Tuesday, February 14, 2006

All hail the tyrant

With the Bush administration’s grasping for more and more power, its insistence on more and more secrecy, its refusal to abide by international or domestic law, we are, in my opinion, seeing the rise of real tyranny. And since Bush isn't the first tyrant who ever arose through history, it's had me wondering how the hell it happens, again and again and again.

Why do people love and support tyrants? Why do they cheer when their own freedom is taken away? Why do they get positively giddy at the notion of their home-grown tyrant suiting up for war and beating other nations into submission?

Why, with the rise of this particular tyrant, doesn't anybody in Congress seem to care very much that Guantanamo's prison is, by the Department of Defense's own estimates, half-filled with people who have never done a blessed thing to anybody?

Among those innocent prisoners are ordinary people who have hopes and dreams, just like ours. And these men may be imprisoned for nothing, NOTHING, for the rest of their lives.

Unlimited detention without charges, the innocent swept up with the guilty, it’s just the sort of thing we'd expect from an oppressive tyrannical regime. How can the U.S. Congress allow this to happen? How can anyone, left, right or middle, in a position of power, not be screaming, raging, demanding the freedom of those wrongly imprisoned?

But nope. Our senators and representatives just sit there with their tails between their legs. And occasionally, when they think it'll look good on their resumes, they make a noise that pollsters tell them will be well-received. And then, they roll over again.

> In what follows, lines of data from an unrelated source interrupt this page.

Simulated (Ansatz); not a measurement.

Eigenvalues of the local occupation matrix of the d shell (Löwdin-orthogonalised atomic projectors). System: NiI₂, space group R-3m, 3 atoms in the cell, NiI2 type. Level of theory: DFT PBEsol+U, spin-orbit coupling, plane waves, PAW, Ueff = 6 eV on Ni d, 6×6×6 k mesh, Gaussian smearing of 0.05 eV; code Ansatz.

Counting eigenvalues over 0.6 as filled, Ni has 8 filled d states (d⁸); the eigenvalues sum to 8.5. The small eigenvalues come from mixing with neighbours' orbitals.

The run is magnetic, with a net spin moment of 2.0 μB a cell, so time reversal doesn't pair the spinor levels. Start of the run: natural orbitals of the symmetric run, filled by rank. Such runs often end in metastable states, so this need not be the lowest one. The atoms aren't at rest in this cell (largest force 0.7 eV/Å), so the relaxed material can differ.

The most obvious sign that a tyrant is rising is how muted and timid are the Congressional complaints against warrantless wiretaps and other spying on Americans. By ignoring the law written by the legislature and refusing to go through the courts, the president has said he is simply not accountable to the other branches of government. If for no other reason than the prospect of losing their own power as members of a co-equal branch of government, you would think that every single member of Congress would be demanding a special prosecutor. Why is it, instead, that so many are defending Bush’s decision to go around them and treat them as, essentially, irrelevant when laws they wrote get in the way of what he wants to do?

I saw some of Attorney General Alberto Gonzales’ testimony. He looked as smug as Dubya himself. His attitude, when answering the U.S. Senators’ questions seemed to be, "fuck you, what are you going to do about it?" He was thumbing his nose at them -- at their constitutional power to legislate. And they, with very few exceptions, were letting him.